Below is a summary of the TotalMark column, which states the total marks obtained by the candidates in the written and oral exam. We see that the mean of the total marks is 304.4 with a standard deviation of 35.31. The summary also displays other relevant quantities such as the median, min, max, and values in 1st and 3rd quartiles.
summary(df_clean$TotalMark)
## Min. 1st Qu. Median Mean 3rd Qu. Max.
## 156.5 289.1 308.5 304.4 326.0 393.2
# Standard deviation of total marks
sd(df_clean$TotalMark)
## [1] 35.30859
In Figure 2, we plot a histogram of the feature ‘TotalMark’ to view the distribution of marks of the candidate pool. It shows that the distribution is bell-shaped but with some skewness to the right. It cannot be termed as a gaussian distribution. The red line denotes the average total marks.
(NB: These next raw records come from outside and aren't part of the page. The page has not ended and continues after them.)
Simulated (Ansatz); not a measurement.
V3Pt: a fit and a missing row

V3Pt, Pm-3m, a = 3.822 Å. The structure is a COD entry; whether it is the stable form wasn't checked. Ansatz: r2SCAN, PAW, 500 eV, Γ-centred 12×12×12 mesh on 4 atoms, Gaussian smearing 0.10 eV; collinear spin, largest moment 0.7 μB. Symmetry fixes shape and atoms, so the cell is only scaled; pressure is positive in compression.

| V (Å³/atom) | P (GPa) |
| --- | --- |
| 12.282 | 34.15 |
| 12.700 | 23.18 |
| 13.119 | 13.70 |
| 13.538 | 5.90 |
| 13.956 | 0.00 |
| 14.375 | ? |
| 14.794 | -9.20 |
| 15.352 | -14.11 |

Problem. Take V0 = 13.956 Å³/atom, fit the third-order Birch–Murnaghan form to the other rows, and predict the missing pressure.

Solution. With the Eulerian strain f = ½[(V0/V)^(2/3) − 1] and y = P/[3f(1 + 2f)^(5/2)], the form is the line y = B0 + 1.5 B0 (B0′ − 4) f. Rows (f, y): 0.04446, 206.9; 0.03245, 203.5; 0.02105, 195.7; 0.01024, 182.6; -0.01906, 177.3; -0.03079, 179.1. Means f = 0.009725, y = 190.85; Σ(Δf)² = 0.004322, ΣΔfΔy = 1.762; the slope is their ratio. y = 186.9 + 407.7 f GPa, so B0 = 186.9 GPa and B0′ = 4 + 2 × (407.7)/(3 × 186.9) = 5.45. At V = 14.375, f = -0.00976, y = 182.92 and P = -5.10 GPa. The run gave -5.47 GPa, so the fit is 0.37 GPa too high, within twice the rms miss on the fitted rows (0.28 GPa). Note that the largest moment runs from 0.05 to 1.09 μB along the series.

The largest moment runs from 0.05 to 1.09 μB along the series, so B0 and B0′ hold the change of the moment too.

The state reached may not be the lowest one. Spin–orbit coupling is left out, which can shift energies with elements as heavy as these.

hist(df_clean$TotalMark,30,xlab = "TotalMark",main = "")
abline(v = mean(df_clean$TotalMark), lwd = 3, col = "red")
Histogram showing the distribution of total marks by the candiate pool. The red line shows the mean of the total marks.
Figure 3 shows boxplots of total marks as a function of the community of the candidates. At first, the distribution of total marks seem to vary significantly between various community groups, but it may not be right. As we saw previously, there are too few candidates in BC(M), ST, SC(A), and OTHERS community groups compared to BC(OBCM), MBC/DC, and SC communities. Moreover, socially and economically, there are wide disparities among each group, more so with BC(M), ST, and SC(A) compared to OTHERS group.
library(ggplot2)
ggplot(data = df_clean, aes(x = Community, y = TotalMark)) +
geom_boxplot(aes(fill = factor(Community)))
Boxplot of TotalMark variable as a function of Community.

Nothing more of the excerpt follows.